A thane, in medieval Scotland, was the title given to a local royal official who headed an administrative and socio-economic unit known as a thanedom or thanage; in rank it was roughly equivalent to the son of an earl or a minor noble charged with royal duties.
The title appears in eastern Scotland in the 12th century and is usually associated with lands held from the crown. It is commonly held to have been introduced or formalised under David I, a noted Anglophile, as replacement for the native Gaelic Tòiseach, deputy to a Mormaer, inspired by the Anglo-Saxon title Thegn, which was broader than its Scottish namesake and was seen as lower than an Earl, which had replaced Mormaers.
Functionally, a Scottish thane acted as a territorial administrator rather than merely a household retainer: they collected revenues and services from the estates in their thanage, exercised local judicial and fiscal authority, and were allowed to retain part of the proceeds as a recognized “thane’s right.” Although thanes often held land in the areas they administered, their administrative authority did not always depend on direct land-holding in a single manor.
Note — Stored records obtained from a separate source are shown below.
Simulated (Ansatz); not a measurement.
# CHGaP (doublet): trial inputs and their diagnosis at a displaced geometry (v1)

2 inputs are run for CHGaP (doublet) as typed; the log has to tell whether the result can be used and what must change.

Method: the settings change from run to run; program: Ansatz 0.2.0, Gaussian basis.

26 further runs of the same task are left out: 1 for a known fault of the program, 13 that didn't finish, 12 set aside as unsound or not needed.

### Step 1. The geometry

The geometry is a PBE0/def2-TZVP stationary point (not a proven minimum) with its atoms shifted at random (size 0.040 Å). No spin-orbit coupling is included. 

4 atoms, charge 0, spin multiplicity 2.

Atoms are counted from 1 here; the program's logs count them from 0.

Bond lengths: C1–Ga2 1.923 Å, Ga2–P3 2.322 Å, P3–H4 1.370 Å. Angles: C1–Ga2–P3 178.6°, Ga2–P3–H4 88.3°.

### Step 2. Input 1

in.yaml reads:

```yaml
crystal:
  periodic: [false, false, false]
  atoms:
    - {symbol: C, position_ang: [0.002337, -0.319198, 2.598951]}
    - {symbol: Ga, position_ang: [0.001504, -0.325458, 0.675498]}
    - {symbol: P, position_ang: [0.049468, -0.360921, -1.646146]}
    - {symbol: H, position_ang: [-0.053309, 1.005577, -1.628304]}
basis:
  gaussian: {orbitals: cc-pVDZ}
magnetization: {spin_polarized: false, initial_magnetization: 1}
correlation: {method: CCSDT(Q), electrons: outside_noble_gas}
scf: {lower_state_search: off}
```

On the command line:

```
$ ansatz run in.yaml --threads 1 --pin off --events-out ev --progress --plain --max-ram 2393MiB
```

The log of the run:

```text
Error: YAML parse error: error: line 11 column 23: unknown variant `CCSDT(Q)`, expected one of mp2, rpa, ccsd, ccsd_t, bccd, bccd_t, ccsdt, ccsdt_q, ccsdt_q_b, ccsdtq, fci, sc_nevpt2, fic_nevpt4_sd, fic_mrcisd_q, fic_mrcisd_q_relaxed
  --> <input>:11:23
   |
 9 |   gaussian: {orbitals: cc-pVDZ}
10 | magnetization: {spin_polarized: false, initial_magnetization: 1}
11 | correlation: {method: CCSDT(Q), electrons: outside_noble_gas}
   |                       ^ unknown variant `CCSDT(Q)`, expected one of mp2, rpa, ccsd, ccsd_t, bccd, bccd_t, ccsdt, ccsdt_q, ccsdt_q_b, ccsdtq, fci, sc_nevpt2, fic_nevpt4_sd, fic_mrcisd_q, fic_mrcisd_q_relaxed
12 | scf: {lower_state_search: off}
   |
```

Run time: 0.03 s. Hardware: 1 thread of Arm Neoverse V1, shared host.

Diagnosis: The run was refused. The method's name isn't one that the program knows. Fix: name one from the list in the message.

Most thanes were originally royal officers (answerable to the King), but from the 13th century some thanes became responsible to earls instead; by this period their tenure was increasingly a feudal grant rather than the near-independent position of a pre-Davidian tòiseach. Over time the office and its landholding pattern converged with the wider baronial/feudal system.
By the later Middle Ages the term thane fell from administrative use and was largely superseded by Baron and other feudal titles; nevertheless the historic thanage and the cultural memory of thanes survive; famously William Shakespeare depicts Macbeth of Scotland as holding the Thanage of Glamis and the Thanage of Cawdor, for a time before ascending to the Scottish throne.